Unifeed
UN / MULTIDIMENSIONAL POVERTY INDEX
STORY: UN / MULTIDIMENSIONAL POVERTY INDEX
TRT: 1:13
SOURCE: UNIFEED
RESTRICTIONS: NONE
LANGUAGE: ENGLISH /NATS
DATELINE: 7 OCTOBER 2021, NEW YORK CITY
FILE
1.Exterior shot, UN Headquarters
7 OCTOBER 2021, NEW YORK CITY
2.Wide shot, press room
3.Wide shot, spokesperson at the podium
4.Cutaway, reporters
5.SOUNDBITE (English) Stephane Dujarric, Spokesperson for the UN Secretary-General:
“The UN Development Programme today released its global multidimensional poverty index which reveals stark inequalities among ethnic groups. The index, which examines the level and composition of multidimensional poverty across 109 countries, covering 5.9 billion people, found that disparities in multidimensional poverty across ethnic and racial groups are greater than disparities across geographical and subnational regions.”
6.Cutaway, reporters
7.SOUNDBITE (English) Stephane Dujarric, Spokesperson for the UN Secretary-General:
“For example, in Bolivia, indigenous communities account for about 44 percent of the population, but represents 75 percent of multidimensionally poor people. The figures are also stark in India, were five out of six multidimensionally poor people were from lower tribes or castes.”
8.Cutaway, reporters
9.Wide shot, spokesperson at the podium
“Disparities in multi-dimensional poverty across ethnic and racial groups are greater than disparities across geographical and subnational regions,” according to the UNDP global Multidimensional Poverty Index (MPI) released today, the United Nations Spokesperson Stephane Dujarric said at the press conference in New York.

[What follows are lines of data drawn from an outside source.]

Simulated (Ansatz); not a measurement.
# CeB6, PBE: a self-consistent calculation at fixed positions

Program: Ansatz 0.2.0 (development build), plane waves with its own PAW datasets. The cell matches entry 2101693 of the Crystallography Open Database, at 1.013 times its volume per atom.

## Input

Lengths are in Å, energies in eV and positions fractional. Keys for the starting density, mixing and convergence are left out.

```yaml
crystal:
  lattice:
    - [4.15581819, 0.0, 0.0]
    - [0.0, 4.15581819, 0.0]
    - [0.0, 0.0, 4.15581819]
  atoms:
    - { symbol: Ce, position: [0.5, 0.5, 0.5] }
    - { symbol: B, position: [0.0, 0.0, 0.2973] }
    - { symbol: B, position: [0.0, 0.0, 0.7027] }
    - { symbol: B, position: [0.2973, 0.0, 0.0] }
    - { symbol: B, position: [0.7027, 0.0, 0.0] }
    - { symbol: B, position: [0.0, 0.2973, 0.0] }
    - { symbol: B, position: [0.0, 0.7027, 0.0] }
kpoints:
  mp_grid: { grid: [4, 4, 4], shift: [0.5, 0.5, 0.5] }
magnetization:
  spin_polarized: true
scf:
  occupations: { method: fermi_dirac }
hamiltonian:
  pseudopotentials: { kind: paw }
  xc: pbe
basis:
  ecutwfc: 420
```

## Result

The MPI, produced by the United Nations Development Programme (UNDP) and the Oxford Poverty and Human Development Initiative measures poverty by considering various deprivations experienced by people in their daily lives, including poor health, insufficient education and a low standard of living. Today’s report examines the level and composition of multidimensional poverty across 109 countries covering 5.9 billion people and presents an ethnicity/race/caste disaggregation for 41 countries with available information.
The report finds that, in some cases, disparities in multidimensional poverty across ethnic and racial groups are greater than disparities across geographical subnational regions. Indeed, when the MPI is disaggregated by ethnic group, the range in values is greater than that across all 109 countries and all other disaggregations tested.
It also shows how, within a country, multidimensional poverty among different ethnic groups can vary immensely. For example, the difference in the percentage of people who are multidimensionally poor across ethnic groups is more than 70 percentage points in Gabon and Nigeria.
In Latin America, indigenous peoples are among the poorest. For instance, in Bolivia indigenous communities account for about 44 percent of the population but represent 75 percent of multidimensionally poor people. The figures are also stark in India where five out of six multidimensionally poor people were from lower tribes or castes.
The multidimensional analysis also maps out next steps. The MPI combines the incidence and the intensity of poverty. The two poorest ethnic groups in Gambia - the Wollof and the Sarahule - have roughly the same MPI value, but their deprivations differ, suggesting different policy actions are needed to reduce multidimensional poverty.
An intrahousehold analysis of multidimensional poverty focused on gender is also included. Worldwide about two-thirds of multidimensionally poor people (836 million) live in households where no woman or girl completed at least six years of schooling. One-sixth of all multidimensionally poor people (215 million) live in households in which at least one boy or man has completed six or more years of schooling but no girl or woman has. The report also finds that women and girls living in multidimensional poverty are at higher risk of intimate partner violence.